Touch-screen kiosks on streets with city information. Public-facing portal displaying city’s monetary data. 3-1-1 apps for non-emergency service requests.
A growing number of American cities are adopting these technologies to become more transparent, and friendlier. They want you to be able to easily access government information – from payroll and debt obligation to zoning codes. Their 3-1-1 systems are staffed with customer service reps to help you find out about city services, say, when to put out recycling.
Here are 5 such technology improving the livability of cities:
If you live in the Show-Me state and want to know how your state is managing its money, the data is one click away.
Missouri’s new public-facing portal, the Show-Me Checkbook, went live on Aug. 21.
Its designed to be a one-stop shop for residents looking to find the state’s monetary data such as payroll, debt obligations and cash flow. It’s populated by more than 20 million data points, with roughly 10,000 new data points added each day.
Prior to the launch, Missouri’s financial data was hard to find and analyze. In fact, the state received a D+ grade for financial transparency from the Public Interest Research Group in April of 2018. The nonprofit advocate also rated the state as “lagging” in online access to agency spending data and ranked it tied with Maine in 39th place.
“Unfortunately, in the past, the state has not provided adequate tools for accessing information about state finances,” State Treasurer Eric Schmitt said.
“Missourians have a right to see how their money is being spent and managed in Jefferson City and Show-Me Checkbook lets them do just that.”
Smart Kiosks on the Streets
Kansas City and New York City have them.
Now St. Louis, Mo. and Aurora, Ill., are looking to install them on their streets – these 6 to 7 feet tall, smart touch-screen kiosks.
If you are new to the city, they could very helpful. They offer free Wi-Fi, directions to local businesses and tourist attractions, public transit maps and emergency alerts.
In addition, they monitor traffic congestion and air pollution.
In New York City, the LinkNYC kiosks – that replaced the old phone booths – is set to add bus arrival times to 29 kiosks in Brooklyn, with the service set to soon expand to the remaining 1,700 kiosks in the other boroughs.
The high-speed kiosks, which have Wi-Fi connectivity and allow users to charge their phones, make calls and download music or movies for free, will soon be installed in Downtown Newark NJ.
“From voter registration to healthcare enrollment, and now with real-time bus information on Brooklyn kiosks, LinkNYC has once again proven to be more than just fast and free Wi-Fi,” said Samir Saini, New York City’s IT Commission and Chief Information Officer.
3-1-1 is not new.
But it’s getting makeovers with new technology.

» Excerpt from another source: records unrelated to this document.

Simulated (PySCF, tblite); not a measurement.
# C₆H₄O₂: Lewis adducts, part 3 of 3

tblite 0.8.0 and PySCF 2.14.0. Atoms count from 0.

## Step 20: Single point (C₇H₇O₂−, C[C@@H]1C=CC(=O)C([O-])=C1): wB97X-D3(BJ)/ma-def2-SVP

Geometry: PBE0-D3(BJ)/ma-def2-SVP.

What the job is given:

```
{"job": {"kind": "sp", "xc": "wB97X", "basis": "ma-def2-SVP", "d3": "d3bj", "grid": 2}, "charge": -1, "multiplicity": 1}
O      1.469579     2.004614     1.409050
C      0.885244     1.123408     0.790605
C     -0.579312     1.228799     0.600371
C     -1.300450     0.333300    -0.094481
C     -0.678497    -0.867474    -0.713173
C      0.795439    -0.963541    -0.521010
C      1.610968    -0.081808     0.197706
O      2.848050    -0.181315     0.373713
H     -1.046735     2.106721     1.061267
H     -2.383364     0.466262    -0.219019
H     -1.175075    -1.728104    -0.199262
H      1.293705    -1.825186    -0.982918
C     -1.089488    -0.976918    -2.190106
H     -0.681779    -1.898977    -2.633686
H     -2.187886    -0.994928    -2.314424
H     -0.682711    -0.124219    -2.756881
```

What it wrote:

An easy-to-remember number, 3-1-1 connects citizens with customer services rep who help with requests for non-emergency city services and information. For example, when citizens want to know when to put out recycling or alternate-side parking information, they often call their city’s 3-1-1 for information.
Many cities such as Pittsburgh, Boston and Los Angeles launched 3-1-1 apps in recent years with enhanced services including bill paying capability. In Boston, the system uses a computer model that takes a description of the citizen’s issue and suggests case types that are most likely to fit that description – making it easier to submit requests.
Baltimore was the first city to launch 3-1-1 for non-emergency policy services in 1996, with the help of a $300,000 federal grant. The following year, the Federal Communications Commission made the number available to police departments in other cities with the idea of relieving congestion on 9-1-1 circuits.
Today, more than 200 US cities have 3-1-1 in place.
The sophisticated systems now use 311 data not just to deploy services but also to measure their own performance and make crucial budget and policy decisions.
Imagine a city passageway that’s busy with foot and bike traffic during morning and evening rush hours.
But in the quiet afternoon hours, it transforms into a children’s play space.
On weekends, its rejigged for a block party or even a basketball game.
That scenario is possible, if Dynamic Street – a prototype paver – pans out.
Being developed by Carlo Ratti Associati (CRA) alongside Sidewalk Labs — subsidiary of Google parent company Alphabet, the modular system holds much promise with it hexagonal pavers designed to be easily moved around, “within hours or minutes,” according to the companies, during different time of the day for different purposes.
“The Dynamic Street creates a space for urban experimentation,” said Ratti, who also serves as the director of the Senseable City Lab at the Massachusetts Institute of Technology, has told media. “With this project, we aim to create a streetscape that responds to citizens’ ever-changing needs.”
Local zoning codes aren’t easy to understand.
It could take a lot of time and effort to figure out the zoning codes of a particular jurisdiction if, say, a developer is looking to build a mixed-use project, or a policymaker wants to know the impact of a policy change.
idevelop.city is trying to help.
The California startup has digitized the zoning codes of 17 cities including Los Angeles and Austin, Texas, according to media reports.
The resulting interactive maps are easy to navigate, where users can customize their requests to see specific types of zones. Since the solution is aimed mostly at real estate developers, the company doesn’t charge cities for the digitization or the use of their software.